Six Personal Branding Moves You Need Now


Your personal brand helps you stand apart from the masses. It establishes you as an individual and lets the rest of the world know who you are and what you’re about.

Personal branding shouldn’t be taken lightly, nor should it be ignored in favor of more “important” initiatives. To ensure that your own brand accurately reflects your mission, follow these six steps to personal branding success:

1. Create a plan of action for your personal brand.

Set specific goals for your brand.

Consider how you’d like others to see you and speak about you. Look at where you’re at now and where you’d like to be in the future, and then create a roadmap that will help you achieve those goals.

If, for example, you want to be thought of as a successful inventor—but you haven’t told anyone about your latest inventions—then it’s time to focus on that exciting part of your career.

2. Approach it with the same passion you give everything else.

Don’t be afraid to promote yourself and talk about your achievements. Throw in a few failures and future goals, while you’re at it, because these elements will let everyone know that you are indeed human.

3. Consider your uniqueness.

Coca-Cola and Dell didn’t become personal branding behemoths by going with the flow and copying others.

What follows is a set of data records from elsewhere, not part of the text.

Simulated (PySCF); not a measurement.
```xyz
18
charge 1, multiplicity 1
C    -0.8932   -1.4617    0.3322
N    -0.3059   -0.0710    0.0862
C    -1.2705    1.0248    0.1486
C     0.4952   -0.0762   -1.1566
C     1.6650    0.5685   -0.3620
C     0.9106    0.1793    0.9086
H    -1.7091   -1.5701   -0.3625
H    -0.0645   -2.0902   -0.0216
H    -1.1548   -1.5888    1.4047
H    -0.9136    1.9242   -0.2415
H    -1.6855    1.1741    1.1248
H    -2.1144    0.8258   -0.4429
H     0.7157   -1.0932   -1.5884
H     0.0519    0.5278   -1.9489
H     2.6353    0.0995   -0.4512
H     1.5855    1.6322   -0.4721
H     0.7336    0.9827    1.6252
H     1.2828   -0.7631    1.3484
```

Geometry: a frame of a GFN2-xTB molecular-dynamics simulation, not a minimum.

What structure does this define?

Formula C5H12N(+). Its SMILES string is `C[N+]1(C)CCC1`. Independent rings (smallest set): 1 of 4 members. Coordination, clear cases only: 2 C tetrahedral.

Look at what unique values and attributes you bring to the table and capitalize on them when creating your personal brand. What sets you apart? Why are you different? What makes you special?

The answers to these questions will help you lay out the framework for your branding strategy.

4. Aim to solve a problem or hurdle a challenge.

Your personal brand should help others solve a problem or tackle a challenge.

If, for example, your online travel agency specializes in cruise vacations, then a good move would be to establish yourself as the “go to” person for cruise information (good, bad and otherwise). That way, the people who call on you for information (both online and offline) will think of you first when it comes time to book a trip.

5. Shape your personal branding efforts around your target audience.

Let’s say you’re an experienced CEO who was laid off during the economic downturn.

You’re ready to get back into the job market, and you need to position yourself as an employable, reliable executive who had a bad turn of luck.

Keep your future employer in mind as you craft your personal branding strategy by asking yourself questions like: What do they want to know about me? What are they looking for in a new executive? What are they not looking for? And finally, how can I fill those needs with my own experience and knowledge?

6. Stick with your brand.

Changing your personal brand drastically every few months is a bad idea.

That’s not to say you can’t tweak it and improve on it, but doing a complete 180-degree switch midstream will only make people think you’re a bit wishy-washy, at best. Stick with what works, adjust as needed, and focus on maintaining a strong personal branding presence that withstands time.

By using these six tips—from the planning to the internal observations to the identification of a target audience—you’ll be well equipped to formulate a personal branding plan for today and for the future.